D Street Projects
The land for the West Broadway Housing Development was cleared in 1941, and the project opened in 1949 with 972 units intended for white veteran families only. In 1962, upon receipt of a lawsuit filed by a civil rights group, the Boston city government under Mayor John F. Collins (1960–1968) desegregated the project. It was the first state development under Chapter 200 of the Massachusetts legislature's Acts and Resolves of 1948 to open and the only one built on a slum clearance site, having originally been planned as a privately financed project in 1934.
It was one of the Boston projects which remained predominantly white well into the 1990s, despite a largely non-white waiting list for public housing. By the early 1980s, it was one of the most troubled projects in the city, and when Lewis "Harry" Spence was appointed receiver of the Boston Housing Authority, was chosen as one of the three demonstration projects for renovations. The plan, which won urban design awards, involved breaking up the 27-acre (11-hectare) development into seven "villages" containing 675 apartments, reintroducing the street grid and replacing the original landscaping with courtyard spaces, and transforming the architecture by adding design elements such as pitched roofs, at a total estimated cost of over $60 million. Although the project is in a rough neighborhood, South Boston was rapidly gentrifying, and in 2000 the remaining quarter of the housing was instead turned over to redevelopment for mixed-income housing and businesses.
References
- ^ Rothstein, Richard (2017). The Color of Law: A Forgotten History of How Our Government Segregated America. New York: Liveright Publishing Corporation. pp. 25–26. ISBN 978-1631494536.

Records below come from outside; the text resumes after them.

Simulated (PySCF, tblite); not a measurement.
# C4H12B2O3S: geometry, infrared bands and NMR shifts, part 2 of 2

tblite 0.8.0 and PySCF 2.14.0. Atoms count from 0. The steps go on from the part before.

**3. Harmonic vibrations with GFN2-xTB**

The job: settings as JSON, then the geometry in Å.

- ^ Lawrence J. Vale, From the Puritans to the Projects: Public Housing and Public Neighbors, Cambridge, Massachusetts: Harvard, 2000, ISBN 9780674002869, pp. 187, 246.
- ^ "New D Street public housing earns A's", Boston Herald, April 4, 2005.
- ^ Vale, pp. 304, 341.
- ^ Case, Anne C.; Katz, Lawrence F. (May 1991). "The Company You Keep: The Effects of Family and Neighborhood on Disadvantaged Youths". NBER Working Paper No. 3705. doi:10.3386/w3705.
- ^ Vale, pp. 352–53, 356, 440 note 20.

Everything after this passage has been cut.